Josh Durgin [Sat, 16 Mar 2013 00:28:13 +0000 (17:28 -0700)]
librbd: optionally wait for a flush before enabling writeback
Older guests may not send flushes properly (i.e. never), so if this is
enabled, rbd_cache=true is safe for them transparently.
Disable by default, since it will unnecessarily slow down newer guest
boot, and prevent writeback caching for things that don't need to send
flushes, like the command line tool.
Refs: #3817 Signed-off-by: Josh Durgin <josh.durgin@inktank.com> Reviewed-by: Sage Weil <sage@inktank.com>
Sam Lang [Mon, 18 Mar 2013 21:59:04 +0000 (16:59 -0500)]
mds: Handle ENODATA returned from getxattr
The osds might return ENODATA if we request an
xattr that doesn't exist. In this case, we're
requesting the 'parent' xattr so that we can
remove all the forwarding pointers, but the xattr
may not have been written (which only happens on
log segment trim), so we don't assert here.

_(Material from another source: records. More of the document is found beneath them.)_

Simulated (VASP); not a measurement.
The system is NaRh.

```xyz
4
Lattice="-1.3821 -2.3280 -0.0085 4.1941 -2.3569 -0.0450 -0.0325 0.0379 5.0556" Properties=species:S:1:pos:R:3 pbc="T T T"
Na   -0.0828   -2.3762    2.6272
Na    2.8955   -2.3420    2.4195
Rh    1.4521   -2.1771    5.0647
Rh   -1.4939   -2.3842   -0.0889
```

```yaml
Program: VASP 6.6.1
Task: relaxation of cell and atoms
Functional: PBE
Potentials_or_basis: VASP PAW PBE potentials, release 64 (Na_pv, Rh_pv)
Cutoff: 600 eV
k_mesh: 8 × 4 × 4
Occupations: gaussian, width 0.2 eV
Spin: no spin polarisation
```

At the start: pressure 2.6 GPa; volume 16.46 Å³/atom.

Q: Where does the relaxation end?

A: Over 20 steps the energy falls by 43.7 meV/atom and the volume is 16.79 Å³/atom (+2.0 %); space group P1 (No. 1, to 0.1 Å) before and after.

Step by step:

Signed-off-by: Sam Lang <sam.lang@inktank.com> Reviewed-by: Sage Weil <sage@inktank.com>
mon: HealthMonitor: Keep track of monitor cluster's health
The HealthMonitor builds upon the QuorumService interface, and should be
used to keep track of all and any relevant information about the monitor
cluster (maybe even about all the cluster if need be).
This patch also introduces the HealthService interface, used to define
a HealthMonitor service, responsible for dispatching 'MMonHealth' messages
(the QuorumService interface dispatches generic 'Message').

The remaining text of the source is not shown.